Several retail establishments on the street sell Corona Extra openly.

At the corner of NE 42nd and Killingsworth, one finds banners hanging, reading “Color de la Comunidad” and “NE 42nd Business Community,” and several businesses: Ole Frijole Delicious Mexican Food, Taqueria Oaxaca, Novedades Santo Domingo.

Have you discussed the issue with the NE 42nd folks?

At 33rd and Killingsworth is the New Seasons store.

At 30th and Killingsworth are Milagros and Autentica Mexican Food.

The list goes on, the point is that there is much low-hanging fruit here and I wonder if the Committee actually ever contacted residents and businesses on the street. I have no idea, and that points again to the flawed process.

Seventh, TriMet could play an important role here and participate in the discussion. The # 72, Portland’s busiest route, traverses the length of 82nd and much of Killingsworth, and I can see the appeal of putting some paint on those buses and promoting the 82nd Avenue of the Roses/Cesar Chavez Boulevard route.

Eighth, there is only one business on Killingsworth that uses the street name in its business name, indicating the low appeal to the business community.

My last point on this post is one of puzzlement:

Hacienda CDC owns much of the low hanging fruit on Killingsworth, and I both wonder why they haven’t championed renaming that street (why it isn’t already renamed). and why Bertha Ferran of the Hacienda CDC Board of Directors was at the Ockley Green meeting, supporting the renaming of Interstate and chiding local residents not to be so resistant to change.

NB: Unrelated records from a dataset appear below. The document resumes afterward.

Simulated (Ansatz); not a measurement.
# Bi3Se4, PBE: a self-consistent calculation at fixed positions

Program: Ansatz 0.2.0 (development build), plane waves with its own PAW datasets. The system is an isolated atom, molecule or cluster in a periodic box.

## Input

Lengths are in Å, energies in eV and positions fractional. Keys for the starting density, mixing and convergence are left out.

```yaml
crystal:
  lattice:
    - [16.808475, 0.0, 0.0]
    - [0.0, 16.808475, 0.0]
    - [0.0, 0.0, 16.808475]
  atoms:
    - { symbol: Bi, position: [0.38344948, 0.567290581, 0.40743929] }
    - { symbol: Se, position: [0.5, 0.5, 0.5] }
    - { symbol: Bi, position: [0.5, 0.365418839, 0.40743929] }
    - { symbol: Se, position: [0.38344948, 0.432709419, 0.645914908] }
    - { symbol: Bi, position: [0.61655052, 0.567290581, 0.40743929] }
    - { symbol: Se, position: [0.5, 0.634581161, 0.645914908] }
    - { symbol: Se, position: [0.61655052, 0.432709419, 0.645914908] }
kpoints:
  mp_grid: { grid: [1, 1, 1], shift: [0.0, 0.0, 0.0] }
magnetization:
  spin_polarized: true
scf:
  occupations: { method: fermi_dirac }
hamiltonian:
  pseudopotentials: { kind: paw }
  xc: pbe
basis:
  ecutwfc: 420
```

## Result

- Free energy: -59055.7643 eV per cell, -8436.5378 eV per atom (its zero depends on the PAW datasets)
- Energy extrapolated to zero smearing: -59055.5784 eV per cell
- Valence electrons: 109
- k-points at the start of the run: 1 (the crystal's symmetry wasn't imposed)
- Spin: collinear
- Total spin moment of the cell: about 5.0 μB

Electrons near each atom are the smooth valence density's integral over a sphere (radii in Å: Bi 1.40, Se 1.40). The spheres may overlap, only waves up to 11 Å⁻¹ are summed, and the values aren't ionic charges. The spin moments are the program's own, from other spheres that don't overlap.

I’d rather hear her say why she doesn’t support renaming Killingsworth. Sure beats me.

Viva Cesar Chavez!

Sean Cruz
October 8, 2007

4 comments:

Felicia Williams said...

You make many valid points in your posting. I do disagree with you about race being a fator. It seems obvious that race is a central issue as people focus on Cesar Chavez's Mexican heritage rather than on his American heritage and it is unfortunate that people won't support renaming a street anywhere except in a neighborhood with a strong Latino presence. Isn't that trivializing his legacy? Doesn't that imply that his hero status is only really important to those who share his ethnic heritage? Why can't he be honored in any neighborhood? Why not downtown Portland? As an American, I feel he should be added to the pantheon of great American leaders and his life's work is certainly more significant than that of most of our U.S. presidents. I think it's time to bring people out of the wings and place them front and center in American history, regardless of their ethnicity, sexuality, gender, or religion. But, if people want Killingsworth and it's easier than Interstate or downtown streets, I will support that, too.

sean cruz said...

Felicia:

thanks for your comment. You ask a lot of questions! I don't think I know many people who do not have a strong positive or affirmative connection to Cesar Chavez in one way or another. And I don't know how to go about trivializing his legacy. His legacy is what it is regardless of whether this person or that person doesn't like it.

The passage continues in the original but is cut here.